A structural battery is a multi-material capable of providing structural properties while storing electrochemical energy. A team of researchers has just presented a new type of structural battery whose performance is 10 times higher, both in terms of electrical energy storage and rigidity or mechanical resistance.
The weight of the batteries is currently a brake on the development of electric planes and a handicap to the development of clean vehicles. This work, carried out by Swedish researchers from the Chalmers University of Technology, in collaboration with the Royal Institute of Technology KTH in Stockholm, opens the way to “massless” energy storage.
A technology that combines energy storage and mechanical resistance
While the structural battery concept is not new, the results achieved so far have not lived up to expectations. In 2007, the US Army Research Laboratory (ARL) made the first attempt to manufacture a laminated structural composite. Unfortunately, the resulting composite structural battery was unable to store electrochemical energy due to poor electrical insulation. On the other hand, it had interesting mechanical characteristics.
Meanwhile, several attempts have been made by others, notably through the use of gel electrolytes and new types of electrodes, but the mechanical properties this time were too weak.
Until now, no structural battery technology seemed to have both good energy storage capacity and sufficient mechanical strength.
A new type of stronger structural battery, based on carbon fiber
The new battery technology proposed by the research team consists of a carbon fiber negative electrode, a positive electrode composed of an aluminum film, a glass fiber separator and a structural electrolyte matrix (SBE).
It is the result of many years of research, their work having been named by Physics World as one of the ten greatest scientific breakthroughs of 2018.
The paper recently published in open access in the journal Advanced Energy & Sustainability Research thus highlights interesting performances. With a stiffness of 25 GPa, this structural battery prototype is in theory able to compete with many materials on the market.
Furthermore, the battery they developed has an energy density of 24 Wh/kg, which is equivalent to about 20% of the capacity of a lithium ion battery. If this may not seem like much, it should also be taken into account that this material will make it possible to lighten vehicles by integrating the battery directly into their structure. The energy consumption of a vehicle in operation will thus be considerably reduced, which is likely to greatly reduce the environmental footprint.
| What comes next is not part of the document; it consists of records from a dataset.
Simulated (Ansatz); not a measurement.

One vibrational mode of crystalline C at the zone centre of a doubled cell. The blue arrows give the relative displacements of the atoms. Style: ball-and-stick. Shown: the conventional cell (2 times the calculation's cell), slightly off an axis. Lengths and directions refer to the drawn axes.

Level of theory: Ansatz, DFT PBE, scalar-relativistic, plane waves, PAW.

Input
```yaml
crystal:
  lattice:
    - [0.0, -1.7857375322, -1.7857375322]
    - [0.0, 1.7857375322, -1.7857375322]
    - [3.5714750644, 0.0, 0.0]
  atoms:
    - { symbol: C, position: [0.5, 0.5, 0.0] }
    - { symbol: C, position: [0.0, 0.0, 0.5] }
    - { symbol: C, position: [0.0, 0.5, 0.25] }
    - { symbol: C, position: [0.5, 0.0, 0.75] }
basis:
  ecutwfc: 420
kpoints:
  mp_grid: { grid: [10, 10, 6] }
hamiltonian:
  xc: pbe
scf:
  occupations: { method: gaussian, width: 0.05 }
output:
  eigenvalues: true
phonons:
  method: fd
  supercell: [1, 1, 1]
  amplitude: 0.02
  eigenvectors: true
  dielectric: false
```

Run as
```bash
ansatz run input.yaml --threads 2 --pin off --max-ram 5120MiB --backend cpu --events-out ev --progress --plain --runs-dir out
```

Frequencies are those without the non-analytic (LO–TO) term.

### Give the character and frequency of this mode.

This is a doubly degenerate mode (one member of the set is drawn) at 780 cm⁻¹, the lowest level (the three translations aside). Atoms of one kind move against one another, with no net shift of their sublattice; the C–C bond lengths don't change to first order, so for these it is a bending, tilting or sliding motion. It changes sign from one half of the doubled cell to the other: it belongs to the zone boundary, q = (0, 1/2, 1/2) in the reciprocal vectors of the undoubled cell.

An infinity of long-term applications
Leif Asp, first author of the study, is enthusiastic, saying in a press release: “The next generation structural battery has fantastic potential. If we consider consumer technologies, it would be quite possible, in a few years, to manufacture smartphones, laptops or electric bicycles that weigh half as much as today by being much more compact. “.
In the long term, this type of battery probably has a very wide range. When the performance is sufficient and the technology is mature, it will then become conceivable to design planes, cars or even satellites powered by this type of ultra-light structural battery.
Leif Asp thus confirms that their work arouses strong interest from industrialists in different fields. They have just launched a new project funded by the Swedish National Space Agency. Its aim is to improve the performance of structural batteries by replacing, for example, the aluminum foil at the positive electrode with carbon fibre, in order to improve rigidity and energy density.
Because the performances are still largely improvable. Leif Asp, professor at Chalmers and responsible for the project, estimates that an energy density of 75 Wh/kg and a stiffness of 75 GPa are realistic objectives. If such numbers are ever achieved, then next-generation structural batteries will be as strong as aluminum, but much lighter.